Algonquin College grad grapples with staff over Palestinian flag
For her convocation ceremony last week, Algonquin College graduate Rama Al-Zubi wanted to walk across the stage at Canadian Tire Centre waving her Palestinian flag.
"When it's my time on stage, I'm celebrating me, and Palestinian is me," Al-Zubi told CBC.
Before she was able to wave the flag of her homeland, however, she first had to win a tug of-war with a faculty member who tried to pull it away from her as her name was being called. The incident on June 19 was captured on video.
"I yelled, 'Let go!' and took the flag away from him," Al-Zubi recounted. "He was pulling very hard."
Tug-of-war over Palestinian flag at Algonquin College convocation
10 hours ago
Duration 0:09
Al-Zubi, a graduate of the college's film and media production program, said she was not told of any policy that would prevent her from waving the Palestinian flag during the ceremony.

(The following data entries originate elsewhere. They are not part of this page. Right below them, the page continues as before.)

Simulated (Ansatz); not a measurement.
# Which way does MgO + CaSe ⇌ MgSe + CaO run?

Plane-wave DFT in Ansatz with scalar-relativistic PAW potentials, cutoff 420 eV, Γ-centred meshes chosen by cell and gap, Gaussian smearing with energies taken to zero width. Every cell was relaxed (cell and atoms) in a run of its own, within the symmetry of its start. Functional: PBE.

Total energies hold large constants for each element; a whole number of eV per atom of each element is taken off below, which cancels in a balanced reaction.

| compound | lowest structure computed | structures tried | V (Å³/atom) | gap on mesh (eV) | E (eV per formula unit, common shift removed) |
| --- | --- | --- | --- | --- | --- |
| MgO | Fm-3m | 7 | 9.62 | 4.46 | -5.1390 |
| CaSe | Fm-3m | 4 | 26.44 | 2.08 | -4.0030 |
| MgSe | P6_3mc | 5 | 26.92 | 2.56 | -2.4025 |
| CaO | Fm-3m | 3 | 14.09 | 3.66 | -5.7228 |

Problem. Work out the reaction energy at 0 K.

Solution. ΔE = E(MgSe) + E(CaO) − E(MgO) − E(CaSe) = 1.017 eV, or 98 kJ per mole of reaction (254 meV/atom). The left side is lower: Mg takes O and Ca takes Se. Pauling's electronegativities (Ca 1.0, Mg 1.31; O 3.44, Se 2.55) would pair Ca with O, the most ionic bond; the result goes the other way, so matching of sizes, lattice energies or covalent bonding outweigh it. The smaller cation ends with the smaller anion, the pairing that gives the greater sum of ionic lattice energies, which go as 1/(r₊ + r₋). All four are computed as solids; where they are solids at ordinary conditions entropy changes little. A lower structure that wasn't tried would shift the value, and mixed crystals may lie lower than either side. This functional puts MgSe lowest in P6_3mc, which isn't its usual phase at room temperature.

Other graduates crossed the stage with flags from their home countries including Ecuador, but did not experience pushback from faculty or security personnel, Al-Zubi said.
"I don't think it's the problem of a flag, I think it's a problem with the Palestinian flag," she told CBC.
College says flags were banned
In a statement to CBC, Algonquin College said graduates were informed in advance of the venue's policies, which included a ban on flags.
"In keeping with venue rules, flags were not permitted inside," the college said in a statement to CBC. "However, some flags were missed during security screening. As a result, various national flags — including Palestinian flags — were carried across the stage during 12 ceremonies held over four days in Ottawa."
The college said security personnel "including venue and College staff, worked to uphold the guidelines," but added it regrets "any distress the enforcement of these rules may have caused."
Another video posted on social media shows venue staff confronting a graduate with a Palestinian flag after she crossed the stage. That person declined to speak with CBC.
Al-Zubi said she feels like her alma mater tried to stifle her freedom of expression. She said her Palestinian flag, which normally hangs on her bedroom wall, was a gift from a sister and is an object that "feels the closest to home."
She said there has been no follow-up nor disciplinary action from the college since the ceremony.
Incident 'troubling,' says law prof
João Velloso, an associate professor of law at the University of Ottawa, said he found the footage of the June 19 incident "troubling."
"It's not necessarily the flag, but how the staff tried to grab it aggressively instead of just managing it," said Velloso, who was part of a committee shaping the University of Ottawa's response to the months-long encampment of pro-Palestinian demonstrators on campus last year.
Velloso argues convocations are inherently political events, and activism is going to happen despite institutions trying to prevent it.
"In the West, just receiving a degree in gender studies is a political statement," he said. "Graduations come with a political dimension."
Velloso said one way to manage it would be to allow flags and offer support to students who may be triggered by them – whether the flag is from Palestine, Israel, Russia, Ukraine or other conflict zones.